Zipf

Last Revised September 22, 2001
Consider any large randomly-chosen sample of text, (taken from some existing written text material). We assume that the text consists wholly of words, each of which is taken from a finite dictionary of words. Let n be the total number of words in the text, and let t be the number of distinct words in the text. If the text includes some repeated words, then n > t.

Tiny Text Example:

Early to bed and early to rise makes a man healthy, wealthy, and wise.

n = 14 total words.
Three words (to, and, early) are repeated, each once.
t = 11 distinct words.

Make a list of all distinct words in the text, beginning with the most frequently occurring word in the text, and going down to the least frequent word in the text. Assign a rank index r to each distinct word in the text. Let r=1 for the most frequently occurring word, r=2 for the 2nd-most frequent words, etc., down to r=t for the least frequently occurring word in the text. Now define the relative frequency of any word as fr = nr / n where nr is the number of occurrences of the word in the text, and r is its index (chosen according to the word's frequency as described as above).

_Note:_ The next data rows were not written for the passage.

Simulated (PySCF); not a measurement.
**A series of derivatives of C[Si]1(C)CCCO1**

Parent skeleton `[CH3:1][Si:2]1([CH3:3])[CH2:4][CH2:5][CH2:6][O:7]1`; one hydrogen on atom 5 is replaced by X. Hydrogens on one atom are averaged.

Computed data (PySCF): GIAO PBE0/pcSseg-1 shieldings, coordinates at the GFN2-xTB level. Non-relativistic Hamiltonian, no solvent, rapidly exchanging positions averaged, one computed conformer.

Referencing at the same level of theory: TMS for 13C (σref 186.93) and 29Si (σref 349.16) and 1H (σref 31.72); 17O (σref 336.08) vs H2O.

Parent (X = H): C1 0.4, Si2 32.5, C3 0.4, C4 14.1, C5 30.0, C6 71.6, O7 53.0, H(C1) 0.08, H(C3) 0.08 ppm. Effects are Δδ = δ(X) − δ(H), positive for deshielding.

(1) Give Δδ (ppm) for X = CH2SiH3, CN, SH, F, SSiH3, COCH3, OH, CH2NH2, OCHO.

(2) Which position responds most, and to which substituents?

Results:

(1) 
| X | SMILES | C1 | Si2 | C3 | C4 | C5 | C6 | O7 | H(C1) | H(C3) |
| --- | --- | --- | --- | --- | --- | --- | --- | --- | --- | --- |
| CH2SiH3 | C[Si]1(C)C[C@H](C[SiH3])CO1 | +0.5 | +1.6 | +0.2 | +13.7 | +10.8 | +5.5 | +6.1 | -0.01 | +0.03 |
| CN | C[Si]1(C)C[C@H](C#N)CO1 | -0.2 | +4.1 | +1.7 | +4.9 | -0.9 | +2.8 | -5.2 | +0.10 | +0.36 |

Tiny Text Example continued:

r = 1 for the word early. f1 = 2/14.
r = 2 for the word to. f2 = 2/14.
r = 3 for the word and. f3 = 2/14.
r = 4 for the word bed. f4 = 1/14.
etc.
r = 11 for the word wise. f11 = 1/14.

Clearly, fj >= fi if j < i. In 1935, George K. Zipf articulated an empirical law, based on samples of text he examined (in English, Chinese, and Latin), which further detailed and quantified this inequality. It is an approximation which seems to hold for many large samples of "typical" text.

Zipf's First Law of Natural Language: fr = k / r

where k is a proportionality constant,
r is a word's rank index (r = 1 for the most frequently occurring word),
and fr is the relative frequency of that word in the text.
Zipf's Law predicts that the plot of relative frequency of occurrence versus rank index r is an inverse relationship. On log-log paper, the plot of fr or nr versus r will be a straight line with slope = -1. Our tiny text example is too small for us to expect that Zipf's First Law can be even approximately satisfied in it.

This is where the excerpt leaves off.